European cooperation on market surveillance for products that are subject to Union harmonisation legislation usually takes place through informal groups of market surveillance authorities. They meet in the informal and sectorial 'Administrative Cooperation' groups, known as ADCOs, which discuss market surveillance problems in their area. These groups are often chaired by a representative of a national market surveillance authority. However, as the organisation of the meetings of these groups represents a considerable administrative challenge for the chairperson, while many of the market surveillance authorities cannot attend these meetings as a consequence of budgetary constraints, the Commission proposes to increase its support for these groups.

Action 11: More support for 'Administrative Cooperation groups' (ADCOs)

The Commission will provide financial support towards the administrative functioning of most of these groups so that the administrative burden of the organisation of these meetings can be reduced. The Commission will also discuss with the ADCOs the most cost-efficient method for the reimbursement of, or financial support for the travel costs of market surveillance authorities that wish to attend the meetings of the selected groups.

3.5.        Products sold on-line

E-commerce is expanding rapidly and constitutes a new challenge for market surveillance authorities. The public consultation on the revision of the General Product Safety Directive indicated that market surveillance activities with respect to products marketed online take place in a fairly incidental, fragmented and uncoordinated manner[11].

As a consequence, the level of protection and legal support of consumers and other users against risks posed by unsafe products sold on-line lags behind the level of protection provided in respect of other distribution channels. Consumers often buy products online and face problems if the product is unsafe or non-compliant. Unsafe products that were withdrawn and recalled from the EU market may still be available to final users via the Internet.

Action 12: Products sold on-line

The Commission intends to:

- study the ways in which e-shops selling consumer products operate, including the location of large e-commerce operators, e-commerce supply depots and e-commerce supply routes, in particular if products are distributed to the final consumer directly from third countries and the role and importance of SMEs in the e-commerce supply-chain;

- establish, together with the Member States, a common understanding/approach of the ways in which the surveillance of products sold online should be performed in the Union and produce guidance on the enforcement of the rules for products sold online, especially in cross-border situations that require cooperation between the authorities of different Member States or third countries;

- collect information from the Member States enforcement authorities/agencies on such enforcement activities;

- educate consumers and define the roles and responsibilities of the relevant parties (authorities, economic operators and consumers) in the form of short, simple and clear public information statements.

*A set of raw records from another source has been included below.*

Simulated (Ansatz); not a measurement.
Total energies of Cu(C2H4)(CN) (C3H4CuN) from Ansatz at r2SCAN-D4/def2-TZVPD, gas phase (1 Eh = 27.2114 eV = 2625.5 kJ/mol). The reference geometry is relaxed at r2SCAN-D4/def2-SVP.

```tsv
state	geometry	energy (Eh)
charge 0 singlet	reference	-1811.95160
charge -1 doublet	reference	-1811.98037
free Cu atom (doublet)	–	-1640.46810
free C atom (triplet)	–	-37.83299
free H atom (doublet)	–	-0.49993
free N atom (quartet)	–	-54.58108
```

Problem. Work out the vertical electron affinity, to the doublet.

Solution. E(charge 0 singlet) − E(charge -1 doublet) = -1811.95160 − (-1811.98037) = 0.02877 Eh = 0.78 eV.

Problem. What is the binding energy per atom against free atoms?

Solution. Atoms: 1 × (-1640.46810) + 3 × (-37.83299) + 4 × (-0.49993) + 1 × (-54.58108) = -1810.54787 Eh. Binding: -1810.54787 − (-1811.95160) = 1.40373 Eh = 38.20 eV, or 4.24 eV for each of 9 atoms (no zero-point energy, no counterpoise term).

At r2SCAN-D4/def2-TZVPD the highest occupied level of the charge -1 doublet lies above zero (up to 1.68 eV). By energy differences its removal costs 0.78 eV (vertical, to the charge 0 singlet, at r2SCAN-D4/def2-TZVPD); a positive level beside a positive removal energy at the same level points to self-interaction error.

3.6.        A continuous European dialogue with stakeholders

Market surveillance concerns all parties in the supply chain, and needs the input of consumer organisations and businesses, and especially small and medium-sized enterprises (SMEs), relating to their problems and concerns. SMEs play a key role in shaping Europe's economy. However, the administrative burden related to market surveillance controls is comparatively heavier for SMEs than for major businesses.

Under current EU legislation businesses must take action if they know or ought to know that their products present a risk. They are obliged to inform the national authorities, who use the RAPEX system to ensure that all Member States are made aware and take appropriate action on their territories. However, European organisations representing the interests of consumers, SMEs and other businesses have not yet been systematically involved in European efforts to improve market surveillance. This should change.

The proposal for the Market Surveillance Regulation envisages an active role for European businesses and consumer organisations in the European Market Surveillance Forum. Until then, it would be helpful for market surveillance to involve them more closely in identifying problems, listing categories of products that need closer attention and finding effective solutions.

Action 13: The active involvement of European organisations representing consumers, SME and other businesses

Dialogue and cooperation with organisations representing consumers, SMEs and other businesses is essential. They know the products and the risks that they can present to users. The Commission will improve channels for providing feedback, input and suggestions on market surveillance in the Union and on the implementation of this multi-annual plan. This will help to identify new needs for market surveillance and should address the specific concerns of consumers, SMEs and other businesses. Market surveillance authorities could be included, and also where appropriate, their colleagues in third countries.

4.           Improving Supply Chain Supervision

Market surveillance is the responsibility of the relevant national market surveillance authorities. However, all parties in the supply chain, including businesses and consumers, have a role to play. In addition, it is clear that in an EU-wide market cross-border cooperation and coordination with stakeholders is in constant need of strengthening.

4.1.        Focus on the supply chain

The development of the single market, the growing number of types of products, the increasing technical complexity of products and the corresponding blurring of boundaries between product categories, pushes the surveillance of the European single market for products towards a system that is more targeted on the different businesses in the supply chain. In addition, the actors in the supply chain change and evolve, and their responsibilities vis-à-vis compliance controls and the safety of their products are often not clearly identified.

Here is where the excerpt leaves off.